NIPC split causes concern
- By Diane Frank
- Mar 24, 2002
The National Infrastructure Protection Center's future may be in doubt within the FBI, but Director Robert Mueller last week assured Sen. Charles Grassley (R-Iowa) that he would discuss any plans with the senator before making a final decision on whether to dismantle the center.
Grassley sent a letter March 19 to Mueller raising serious concerns about the FBI's plan to dismantle NIPC and split its pieces between the agency's criminal and counterterrorism divisions.
According to a member of Grassley's staff, in a letter dated March 21, Mueller said he will "talk or meet with Sen. Grassley before making a final decision."
The Clinton administration created NIPC in 1998 to serve as an interagency focus point for coordinating analysis of, warnings about and response to threats against the nation's infrastructure.
NIPC has weathered much criticism since its creation, including mistrust from industry because of its placement at the FBI and concerns that it was not truly an interagency organization.
But the General Accounting Office, industry groups and other federal agencies have pointed to improvements at the center in recent years such as better information sharing with the private sector. And "those improvements will be in vain if you implement a plan that dismantles NIPC," Grassley wrote.
Moving NIPC's functions primarily into the criminal division, which investigates criminal acts "will only increase the problems NIPC had in the past with quickly analyzing threat information and issuing timely and accurate warnings," he wrote.

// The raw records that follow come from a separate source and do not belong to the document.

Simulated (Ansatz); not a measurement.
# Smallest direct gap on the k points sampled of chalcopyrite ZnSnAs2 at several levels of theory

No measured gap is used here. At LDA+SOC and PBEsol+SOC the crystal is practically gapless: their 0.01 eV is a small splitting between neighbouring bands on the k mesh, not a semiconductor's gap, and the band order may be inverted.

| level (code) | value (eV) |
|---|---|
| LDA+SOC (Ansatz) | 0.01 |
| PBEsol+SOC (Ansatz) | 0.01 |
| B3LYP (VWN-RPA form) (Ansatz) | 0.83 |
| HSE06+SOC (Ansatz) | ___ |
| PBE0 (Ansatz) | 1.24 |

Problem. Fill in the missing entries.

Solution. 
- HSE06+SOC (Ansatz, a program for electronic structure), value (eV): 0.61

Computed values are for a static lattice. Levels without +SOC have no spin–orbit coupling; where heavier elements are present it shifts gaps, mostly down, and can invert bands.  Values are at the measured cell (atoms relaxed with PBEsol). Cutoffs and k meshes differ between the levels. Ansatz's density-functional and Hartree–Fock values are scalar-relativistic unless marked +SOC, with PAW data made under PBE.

"Second, your plan would destroy the fragile trust between NIPC and the private sector [which] would in turn curtail, if not end, the flow of information from the private sector to the FBI, leaving the bureau essentially blind about threats to critical infrastructure."
Richard Clarke, President Bush's cyberspace security adviser, recently formed a new information coordination center to lead the government's response to cyberattacks. NIPC's analysis and warnings section is one of three key organizations brought into that center.